In accordance with the first embodiment, the first electrically conductive gate layer 104 and the second electrically conductive gate layer 106 are in each case produced from electrically conductive carbon and may be formed with the aid of the deposition method described in the introduction. By way of example, the carbon deposition may be effected at a temperature which is higher than the temperatures usually employed during the deposition of metal gates and which lies below the annealing temperature after an implantation. In accordance with an alternative embodiment it is provided for the first electrically conductive gate layer 104 the second electrically conductive gate layer 106 to be formed as a common (continuous) layer. The strained silicon in the channel region 112 or the strain state of the silicon may be maintained even at higher temperatures.

The first electrically insulating gate layer and the second electrically insulating gate layer may be, for example, in each case an oxide layer, for example, composed of silicon oxide, or a nitride layer.

The substrate layer 130 may be, for example, a silicon substrate layer and may have a thickness of about 50 nm to about 200 nm. By way of example, the thickness of the substrate layer 130 may be approximately 100 nm.

The electrically insulating layer 120 may be, for example, an oxide layer, for example, composed of silicon dioxide, and may have a thickness of about 50 nm to about 200 nm. By way of example, the thickness of the electrically insulating layer 120 may be approximately 100 nm.

Since the channel region 112 is produced from strained silicon, the charge carrier mobility in the channel region 112 may be significantly increased in comparison with conventional field effect transistor arrangements. Moreover, germanium diffusion into the layer composed of the strained silicon may not occur since the layer composed of the strained silicon is arranged directly on the electrically insulating layer 120.

The electrically conductive carbon used for the production of the source region 108 and of the drain region 110 and also for the production of the first electrically conductive gate layer 104 and of the second electrically conductive gate layer 106 may have a significantly higher/better chemical and thermal stability in comparison with those materials/metals which are usually used for the production of the regions mentioned. Thus, electrically conductive carbon, e.g., may not react with aluminum, tungsten and/or copper, and may withstand, for example, even temperatures of more than about 1000° C. during crystallization steps which may be carried out when forming so-called high-k dielectrics, that is to say electrically insulating materials having a high relative permittivity. Furthermore, layers composed of electrically conductive carbon, and thus the corresponding regions which are produced from the electrically conductive carbon, may be deposited/formed in simple steps on account of the very good properties of carbon with regard to the processability, and the deposited layers having electrically conductive carbon may be patterned in a simple manner. Consequently, the field effect transistor arrangement 100 may be produced in a simple and efficient manner.

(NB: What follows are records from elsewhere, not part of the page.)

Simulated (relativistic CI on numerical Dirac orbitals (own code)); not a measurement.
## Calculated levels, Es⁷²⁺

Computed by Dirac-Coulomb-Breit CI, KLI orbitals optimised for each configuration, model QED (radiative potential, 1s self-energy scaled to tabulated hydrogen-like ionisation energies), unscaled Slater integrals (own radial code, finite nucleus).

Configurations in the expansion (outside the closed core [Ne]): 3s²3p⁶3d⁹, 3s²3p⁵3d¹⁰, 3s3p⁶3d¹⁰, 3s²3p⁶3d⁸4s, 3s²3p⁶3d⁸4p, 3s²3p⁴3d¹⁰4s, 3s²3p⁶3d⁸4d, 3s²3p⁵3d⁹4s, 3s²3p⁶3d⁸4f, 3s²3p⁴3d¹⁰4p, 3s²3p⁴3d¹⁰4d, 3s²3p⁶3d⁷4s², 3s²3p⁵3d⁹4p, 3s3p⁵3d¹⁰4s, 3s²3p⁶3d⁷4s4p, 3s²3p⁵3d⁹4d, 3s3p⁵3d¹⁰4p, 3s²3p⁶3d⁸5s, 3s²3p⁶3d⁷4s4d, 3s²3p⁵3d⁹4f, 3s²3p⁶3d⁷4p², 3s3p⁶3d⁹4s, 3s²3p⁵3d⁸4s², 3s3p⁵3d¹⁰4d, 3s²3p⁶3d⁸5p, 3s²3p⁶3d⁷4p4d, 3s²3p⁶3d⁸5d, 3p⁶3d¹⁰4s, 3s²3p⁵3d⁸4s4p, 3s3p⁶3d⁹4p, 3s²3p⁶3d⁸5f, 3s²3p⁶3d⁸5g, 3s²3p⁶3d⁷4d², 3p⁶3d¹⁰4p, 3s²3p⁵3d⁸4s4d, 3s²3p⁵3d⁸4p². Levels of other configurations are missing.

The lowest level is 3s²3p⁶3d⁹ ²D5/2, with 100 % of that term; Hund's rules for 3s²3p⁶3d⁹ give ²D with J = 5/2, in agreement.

Through the use of electrically conductive carbon, the source region 108 and the drain region 110 may furthermore be formed with a resistivity comparable with that of metals. What may be achieved, in particular, is that in the case of small feature sizes, e.g., feature sizes of less than about 100 nm, electron scattering processes in the source region 108 and in the drain region 110 are reduced, such that there may be no rise in resistivity as can be observed for metals, for which the resistivity afforded for macroscopic systems cannot be achieved at feature sizes of less than about 100 nm. Furthermore, the effect of a very low connection resistance for making contact with the two regions may result from the use of electrically conductive carbon for the source region 108 and the drain region 110.

Through the use of electrically conductive carbon for the production of the first electrically conductive gate layer 104 and of the second electrically conductive gate layer 106, it may be possible to set the threshold voltage V_T by way of the gate material, such that a channel implantation/channel doping may be obviated. Moreover, a gate implantation or gate doping as when polysilicon is used may be avoided. Furthermore, when electrically conductive carbon is used, there may be no diffusion of atoms into the channel region as when metal gates are used.

In addition to the abovementioned effects resulting in each case from the use of electrically conductive carbon and from the use of strained silicon, it may be possible, through the use of electrically conductive carbon for the electrically conductive gate layers 104, 106 and also for the source region 108 and the drain region 110 in combination with the use of strained silicon for the channel region 112, to stabilize the channel region 112 and the strained silicon in the channel region 112, that is to say that the strained silicon may be better preserved.

The field effect transistor arrangement 100 in accordance with the second embodiment as shown in FIG. 2 has the same structure as the field effect transistor arrangement 100 in accordance with the first embodiment as shown in FIG. 1, wherein in the second embodiment only the first electrically conductive gate layer 104 and the second electrically conductive gate layer 106 are produced from electrically conductive carbon, and wherein the source region 108 and the drain region 110 are produced from a different material, such as silicon, for example. The dimensions of the individual regions and the materials used for the channel region 112, the two electrically insulating gate layers, the electrically insulating layer 120 and the substrate layer 130 are unchanged with respect to the first embodiment.

In accordance with another embodiment it is possible to produce only the source region 108 and/or the drain region 110 from electrically conductive carbon and to produce the electrically conductive gate layers 104, 106 of the gate region from a different material, such as polysilicon for example.

In accordance with the third embodiment shown in FIG. 3, the field effect transistor arrangement 100 has a planar structure.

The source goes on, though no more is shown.